There is another program like CoCa called Argyll CMS GUI. In contrast to CoCa it enables most, if not all Argyll options.
No good for me. It requires OSX 10.5 running on an Intel Mac. I'm still on OSX 10.4.
I feel that editing can make them equivalent. Which is the better starting point for editing? Which is easier to edit?
After several days of comparing editing techniques, I'm coming to the conclusion that the overall problem of getting the best result from a scanned slide lies not with the selection of the best profiling technique, but in the editing itself. Most of my reference scans require serious editing, even given perfect profiling, and I'm finding that sometimes I cannot obtain similarly good results if I select a different scan gamma to start with, or if I change the colour space. i.e. if after editing I choose a particular image as the optimum (to be used as a reference), most of the time I cannot reach that optimum with a different scan technique or in a different colour space.
Like I mentioned before, I think the >1 gammas can be noisier. Is the extra red noise visible?
I've seen lots of noise if I try and bring the shadow detail out, and I'll take your results as definite – that Gamma 1.0 has the least noise, as would be expected. Although, I have found that extra noise in the darkest shadows, as long as it is not obviously coloured, improves the image because the noise appears to be detail within the black. i.e. solid blacks are not desirable in most images. If they are broken up with noise, it can give the impression of detail, even though it is false detail.
It seems that the deep shadows can be made very neutral, which would make them easier to edit, compared to the standard-preparation profiles that almost all go red in the dark tones.
I have a technique that easily removes the colour cast in deep shadows, but it would be easier to edit if it wasn't there.
I found that even better is to adjust each R,G,B channel individually with its own value. Adjusting the R,G,Bs individually allows you to control the tint in the dark tones to achieve neutrality.
Do you think that will work for a variety of slide images? The shadows on my slides show a range of colour casts because of the lighting conditions: red (sunsets or bright red shirts), green (forest), blue (sky). They have to edited away for a more natural look, and such editing may swamp the small improvements available by adjusting the profile. It's good to have the most accurate profile, so I'll give your new plugin a go to see the effect.
When the profile with this built-in flare compensation is used on an image with less flare, the darker tones can be clipped, making ugly artifacts.
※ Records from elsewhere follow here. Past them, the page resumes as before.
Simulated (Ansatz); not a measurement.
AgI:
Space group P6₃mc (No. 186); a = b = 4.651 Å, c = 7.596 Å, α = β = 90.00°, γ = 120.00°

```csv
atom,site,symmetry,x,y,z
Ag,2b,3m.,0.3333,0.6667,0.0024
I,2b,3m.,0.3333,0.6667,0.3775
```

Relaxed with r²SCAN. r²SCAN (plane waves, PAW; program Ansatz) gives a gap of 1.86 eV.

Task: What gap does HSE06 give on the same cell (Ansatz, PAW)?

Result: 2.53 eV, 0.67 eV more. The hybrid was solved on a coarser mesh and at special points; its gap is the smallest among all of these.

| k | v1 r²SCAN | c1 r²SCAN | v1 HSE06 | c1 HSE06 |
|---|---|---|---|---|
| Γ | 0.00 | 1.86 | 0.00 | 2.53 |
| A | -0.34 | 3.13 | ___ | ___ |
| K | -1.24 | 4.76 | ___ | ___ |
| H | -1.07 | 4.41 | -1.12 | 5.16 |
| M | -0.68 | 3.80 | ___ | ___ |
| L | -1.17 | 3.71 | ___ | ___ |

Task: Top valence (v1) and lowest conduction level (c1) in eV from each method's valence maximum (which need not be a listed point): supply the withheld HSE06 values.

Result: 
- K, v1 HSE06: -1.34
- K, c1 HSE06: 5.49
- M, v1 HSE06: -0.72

I'm seeing some of this clipping, I think. It is difficult to edit away, and if the original slide had a lot of shadow detail, it makes for an unsatisfactory image. I am still finding that editing gamma 1.8 scans sometimes gives the best end-result. Not all the time. Gamma 1.0 comes out on top here and there, and so does sRGB. Which is rather annoying. I was hoping for a single method to give optimum results for all slides.
Clever Kodak?What are the chances that Kodak purposely designed those flaws into GS18-23 so that when profiled, such a target gave the most pleasing shadow result? Monitors, for example, only have 256 levels. If the end result is to be displayed on a digital screen (in my case, eventually, BluRay via a monitor or projector), there must come a point when you have to say: for the best image when viewed, those extra 16-bit levels have to be compressed in a certain way for optimal results on an 8-bit display. I need convincing that all my attempts at better profiling have not resulted in a degraded 8-bit image when viewed – because blacks on the digital image are now closer to the slide-blacks. Deeper blacks are difficult to reproduce digitally (obtaining rich blacks is the Holy Grail of all digital projectors), and having an excess of them, as does Kodachrome, can only cause problems.
Given a perfect profile applied to a perfect scan of a Kodachrome slide, you will still end up with a very poor digital image because Kodachrome has been optimised for projection, not digitising. Kodachrome scans will always require significant editing because of the way they are, and I'm hoping that such editing doesn't render profiling unnecessary. It's been a good learning experience, but I hope it hasn't all been wasted.
What's happening in my testing (a couple of hours a day for six months), is that I'm moving away from the "science" of scanning Kodachrome, and into the "art" aspect. And that may pose more serious difficulties than any of the science.
P.S. Thanks for the emailed profiles. Will test and get back to you.